Speaking to The Verge, Onnela also used the example of tracking body weight as being impacted by the changing algorithm issues. But it all likely comes down to the type of use:

For someone who has just a casual interest in tracking their health, that may be fine — the differences aren’t going to be major. But in research, consistency matters. “That’s the concern,” he says.

University of Michigan sleep researcher Olivia Walch spoke up about this affirming the use of devices that provide raw data:

“It’s validating, because I get on my little soapbox about the raw data, and it’s nice to have a concrete example where it would really matter,” she says.

Another interesting point around data reliability is different study participants wearing smartwatches that have different software and algorithms.

Constantly changing algorithms makes it almost prohibitively difficult to use commercial wearables for sleep research, Walch says. Sleep studies are already expensive. “Are you going to be able to strap four FitBits on someone, each running a different version of the software, and then compare them? Probably not.”

Someone could, for example, run a study using a wearable and come to a conclusion about how people’s sleep patterns changed based on adjustments in their environment. But that conclusion might only be true with that particular version of the wearable’s software. “Maybe you would have a completely different result if you just been using a different model,” Walch says.
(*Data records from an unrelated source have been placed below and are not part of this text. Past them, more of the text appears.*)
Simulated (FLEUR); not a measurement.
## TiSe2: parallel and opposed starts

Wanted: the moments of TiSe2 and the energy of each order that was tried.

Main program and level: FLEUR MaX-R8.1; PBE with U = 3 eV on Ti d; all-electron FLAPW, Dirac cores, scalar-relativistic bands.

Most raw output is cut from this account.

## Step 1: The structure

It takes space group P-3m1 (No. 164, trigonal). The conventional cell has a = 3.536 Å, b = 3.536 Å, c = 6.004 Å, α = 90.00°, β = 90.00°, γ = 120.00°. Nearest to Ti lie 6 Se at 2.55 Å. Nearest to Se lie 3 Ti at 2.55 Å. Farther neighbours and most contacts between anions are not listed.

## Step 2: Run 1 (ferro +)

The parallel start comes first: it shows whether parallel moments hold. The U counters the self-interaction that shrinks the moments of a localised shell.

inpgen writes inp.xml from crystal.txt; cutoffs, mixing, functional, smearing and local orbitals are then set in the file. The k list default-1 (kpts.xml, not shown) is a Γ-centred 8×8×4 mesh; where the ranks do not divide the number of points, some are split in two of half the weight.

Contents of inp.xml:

However, Walch did say looking for broader trends on a “macro scale” may still be useful with wearables like Apple Watch:

“If you’re caring about stuff on that macro scale, then you can make the call that you’d keep using the device,” Walch says. But if the specific heart rate variability calculated on each day matters for a study, the Apple Watch may be riskier to rely on, she says. “It should give people pause about using certain wearables, if the rug runs the risk of being ripped out underneath their feet.”

Apple didn’t respond to The Verge for a comment on the issue.